Every brand is an intangible property of its owner and has a financial value attached to it. It is highly important to maintain the quality standards of a brand in order to keep it as an asset to any company and to maximise its potential value. A strategically well-planned franchise and licensing program should always include business operation guidelines/manuals, training programs and, most importantly, strict quality control measures and mandatory enforcement of quality control guidelines. A licensee/franchisee system which fails to maintain quality control setups is unlikely to survive in today’s tough competitive markets, where consumers know what they want from a particular brand and expect a certain quality standard that they are used to. Quality control is fundamental to ensuring that the license relationship is not detrimental to the brand. Therefore, in order to accomplish brand recognition in a positive manner, it becomes imperative to establish controls over the operations of the licensee or franchisee and the quality of the service or product offered by them.

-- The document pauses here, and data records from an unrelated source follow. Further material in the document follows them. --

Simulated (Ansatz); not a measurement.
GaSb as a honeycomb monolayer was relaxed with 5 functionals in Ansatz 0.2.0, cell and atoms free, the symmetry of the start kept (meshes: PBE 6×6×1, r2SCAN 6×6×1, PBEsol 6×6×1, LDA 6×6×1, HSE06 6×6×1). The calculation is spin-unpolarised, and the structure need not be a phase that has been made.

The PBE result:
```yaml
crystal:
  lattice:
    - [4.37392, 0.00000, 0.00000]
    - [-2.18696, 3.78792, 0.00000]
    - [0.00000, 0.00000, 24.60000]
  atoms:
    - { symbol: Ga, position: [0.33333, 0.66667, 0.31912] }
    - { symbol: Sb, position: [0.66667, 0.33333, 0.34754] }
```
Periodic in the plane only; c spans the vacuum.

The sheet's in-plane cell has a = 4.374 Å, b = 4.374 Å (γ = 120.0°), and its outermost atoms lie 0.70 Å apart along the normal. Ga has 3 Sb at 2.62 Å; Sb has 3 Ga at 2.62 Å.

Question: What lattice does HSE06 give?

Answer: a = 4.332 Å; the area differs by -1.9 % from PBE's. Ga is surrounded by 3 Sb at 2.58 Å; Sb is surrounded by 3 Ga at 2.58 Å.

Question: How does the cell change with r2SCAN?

It has been noted that quite a lot of brand owners and franchisors fear that their decision to license and franchise may lead to a loss of quality control over their brand name and operations and management of their business which their consumers normally expect. It is the quality and uniformity of a product/service that drives the consumers to turn to a brand/franchise for a particular product or service. Adequate control by the licensor is necessary to ensure that the licensee’s products are of the same quality as earlier associated with the licensor’s trademark. A licensor must also maintain quality control over the goods and services sold under the licensed mark in order to retain valid licensing and franchising agreement. Reasonable measure should be taken by the licensor to assure that the goods and services meet the set standards. In case due control over the quality is not maintained, the same may lead to consumer deception and abandonment of the rights vested in the trademark since the same can no longer distinguish the products and services of one proprietor from another. Licenses without adequate quality control have been considered as ‘naked licenses’ and trademark rights have been forfeited in order to protect consumer interests.
On a related note, even when a franchisor provides strict guidelines for the smooth operation of a franchise, they should carry out timely checks to ensure that the franchise is being run according to the standards and specifications laid down by the franchisor. Negligence in monitoring quality in licensing and franchising may also lead to the dilution of the brand and the tarnishing of the reputations of other franchisees in the same franchising network. Compliance with quality control measures should not be viewed as forced actions on the part of the licensor or franchisor but rather should be mutually agreeable genuinely required actions between both the parties for smoother implementation.
Owing to stiff competition in the market and protection of the brand, a number of methods have emerged to maintain quality and to live up to the expectation of the consumers which can be implemented both across licensing and franchising networks. These methods of ensuring quality control can be in the form of express or oral contracts. In other words, quality control may be implemented through provisions agreed to in writing between the parties, through provisions agreed to orally, or through the actual exercise of control, even though there is no written or oral contract.
Written contracts providing for quality control is called a license/franchisee agreement. These agreements usually contain quality control provisions such as the licensee’s/franchisee’s acknowledgment of the licensor’s/franchisor’s:
• right to control quality;
• right to oversee the licensee’s/franchisee’s premises;
• right to observe the products manufacturing process;
• right to approve the licensee’s/franchisee’s marketing, packaging, advertising, and manner of intellectual property usage; and
• right to approve the licensee’s/franchisee’s acknowledgment of the validity of the trademark, ownership by the licensor/franchisor and its agreement for not entering into a competing business.
Licensors/franchisors who strategically develop their system slowly in order to permit the absorption of quality control standards across the board and show the willingness and ability to enforce the quality systems never face quality-related issues and are also successful in avoiding product liability issues arising out of inferior quality products/services.